In one-on-one conversation, Supreme Court Justice Antonin Scalia could be charming, humerous and a pleasant conversationlist.
During my time in Washington — darkened by a decade-long trip to the “dark side” of politics as a GOP operative and later as Divisional Vice President for Political Programs at The National Association of Realtors — I met Scalia several times, shared a table with him at a dinner, and later interviewed him when I returned to a real job as a newspaperman.
Scalia also had a dark side. He was a hard-core right wing Republican who let his political leanings color his judgment and lead him to questionable behavior as a Supreme Court Justice.
He too often allowed himself to sit in judgment on cases where he had a clear conflict of interest. He was urged to recuse himself from cases involving abortion and birth control because his wife, Maureen has a long history of working closely with crisis pregnancy centers as both a “crisis counselor” and as associate director of one in Virginia.
Former Vice President Dick Cheney was a duck-hunting buddy of Scalia at a time when the court was considering a ruling on the vice president’s “stonewalling” case, one of many blatant examples of abuse of power by Cheney. Scalia did not recuse himself.
Scalia’s hunting trips were often set up by lawyers involved in cases before the Supreme Court. It was an active part of his social life.

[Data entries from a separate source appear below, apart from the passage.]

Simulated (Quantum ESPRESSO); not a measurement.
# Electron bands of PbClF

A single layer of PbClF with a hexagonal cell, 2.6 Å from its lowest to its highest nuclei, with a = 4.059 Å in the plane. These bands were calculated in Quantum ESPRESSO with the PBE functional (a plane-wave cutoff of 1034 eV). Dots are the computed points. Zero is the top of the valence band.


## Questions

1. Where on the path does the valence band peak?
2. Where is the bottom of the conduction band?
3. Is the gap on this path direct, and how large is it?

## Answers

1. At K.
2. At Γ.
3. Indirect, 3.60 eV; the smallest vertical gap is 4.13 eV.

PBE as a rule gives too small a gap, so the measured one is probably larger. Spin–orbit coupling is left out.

In a high-visibility case involves quota systems that help minority students to get into college. In Fisher vs. University of Texas, Scalia said:
There are those who contend that it does not benefit African Americans to get them into the University of Texas, where they do not do well, as opposed to having them go to a less advanced school, a slower-track school where they do well.
One of the briefs pointed out that most of the black scientists in this country don’t come from schools like the University of Texas,” he said. “They come from lesser schools where they do not feel that they’re being pushed ahead in classes that are too fast for them.
The comment brought crises of “racism” from some because of the suggestion that Scalia might think that black students are inferior.
In his often dissenting opinions, Scalia was usually acerbic and even more often beholden to his right-wing background.
Scalia’s dissents accused other justices of “interpretive jiggery-pokery” and “pure applesauce.” He suggested those who need more information should “ask the nearest hippie.”
Scalia wasalso a hypocrite. In his dissension on a case trying to gut the Affordable Care Act, he said “the Supreme Court favors some laws over others and is prepared to do whatever it takes to uphold and assists its favorites.”
This was the same Antonin Scalia who helped support the majority of the court in Bush vs. Gore, which declared George W. Bush winner of the 2000 Presidential election before all the votes were counted.
Scalia was the longest serving current member of the Supreme Court, appointed when former actor Ronald Regan was President.
Like the old man who appointed him, Scalia was a dinosaure from another age that needs to be long forgotten.